Comments (1)
Thanks, I fixed the problem, added it to the tests, and created a new release.
It should work starting on 0.2.3.
For what it's worth, what you're doing there is similar to what @avx
does when applied to those three loops, but @avx
should be faster.
using LoopVectorization, Test, BenchmarkTools
M = K = N = 100
T = Float64
C1 = Matrix{T}(undef, M, N); C2 = similar(C1); C3 = similar(C1);
A = rand(M, K); At = copy(A');
B = rand(K, N);
function mulCAtB_2x2block!(C, A, B)
M, N = size(C); K = size(B,1)
@assert size(C, 1) == size(A, 2)
@assert size(C, 2) == size(B, 2)
@assert size(A, 1) == size(B, 1)
T = eltype(C)
if mod(M, 2) == 0 && mod(N, 2) == 0
for m ∈ 1:2:M
m1 = m + 1
for n ∈ 1:2:N
n1 = n + 1
C11, C21, C12, C22 = zero(T), zero(T), zero(T), zero(T)
@avx for k ∈ 1:K
C11 += A[k,m] * B[k,n]
C21 += A[k,m1] * B[k,n]
C12 += A[k,m] * B[k,n1]
C22 += A[k,m1] * B[k,n1]
end
C[m,n] = C11
C[m1,n] = C21
C[m,n1] = C12
C[m1,n1] = C22
end
end
else
@inbounds for n ∈ 1:N, m ∈ 1:M
Cmn = 0.0
@inbounds for k ∈ 1:K
Cmn += A[k,m] * B[k,n]
end
C[m,n] = Cmn
end
end
return C
end
function AtmulBavx!(C, A, B)
@avx for n ∈ 1:size(C,2), m ∈ 1:size(C,1)
Cᵢⱼ = zero(eltype(C))
for k ∈ 1:size(A,1)
Cᵢⱼ += A[k,m] * B[k,n]
end
C[m,n] = Cᵢⱼ
end
end
function AmulBavx!(C, A, B)
@avx for m ∈ 1:size(A,1), n ∈ 1:size(B,2)
Cᵢⱼ = zero(eltype(C))
for k ∈ 1:size(A,2)
Cᵢⱼ += A[m,k] * B[k,n]
end
C[m,n] = Cᵢⱼ
end
end
mulCAtB_2x2block!(C1, At, B);
AtmulBavx!(C2, At, B);
AmulBavx!(C3, A, B);
C4 = At' * B;
@test C1 ≈ C4
@test C2 ≈ C4
@test C3 ≈ C4
I'm running these benchmarks on the latest (not yet released) master, where I did some ad hoc fiddling with how it chooses block sizes to get AtmulBavx!

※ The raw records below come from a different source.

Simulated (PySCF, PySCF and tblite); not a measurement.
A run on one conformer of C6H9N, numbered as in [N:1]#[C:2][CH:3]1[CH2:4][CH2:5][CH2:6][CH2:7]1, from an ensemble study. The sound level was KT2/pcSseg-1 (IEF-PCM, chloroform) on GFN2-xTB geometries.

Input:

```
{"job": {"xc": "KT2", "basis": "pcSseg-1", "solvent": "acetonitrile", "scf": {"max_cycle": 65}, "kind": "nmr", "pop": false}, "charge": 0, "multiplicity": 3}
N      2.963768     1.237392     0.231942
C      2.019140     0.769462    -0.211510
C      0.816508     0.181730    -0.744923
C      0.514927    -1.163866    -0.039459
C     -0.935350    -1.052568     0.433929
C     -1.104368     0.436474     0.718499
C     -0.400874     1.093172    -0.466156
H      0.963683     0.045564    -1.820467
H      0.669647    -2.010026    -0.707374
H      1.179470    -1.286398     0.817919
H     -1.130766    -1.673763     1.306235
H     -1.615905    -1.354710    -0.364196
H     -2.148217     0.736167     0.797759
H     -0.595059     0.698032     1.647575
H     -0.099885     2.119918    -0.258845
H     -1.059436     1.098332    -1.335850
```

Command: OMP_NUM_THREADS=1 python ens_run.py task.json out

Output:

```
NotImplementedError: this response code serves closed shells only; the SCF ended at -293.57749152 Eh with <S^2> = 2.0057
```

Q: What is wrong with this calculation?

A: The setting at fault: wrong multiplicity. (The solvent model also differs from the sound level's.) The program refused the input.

to be faster than mulCAtB_2x2block!
.
Please let me know how the two perform on your computer. I may need to adjust it for AVX
(instruction set) computers as well.
Performance still is bad compared to MKL and the A
-not-tranposed case, as you can see below:
julia> using LinearAlgebra; BLAS.set_num_threads(1)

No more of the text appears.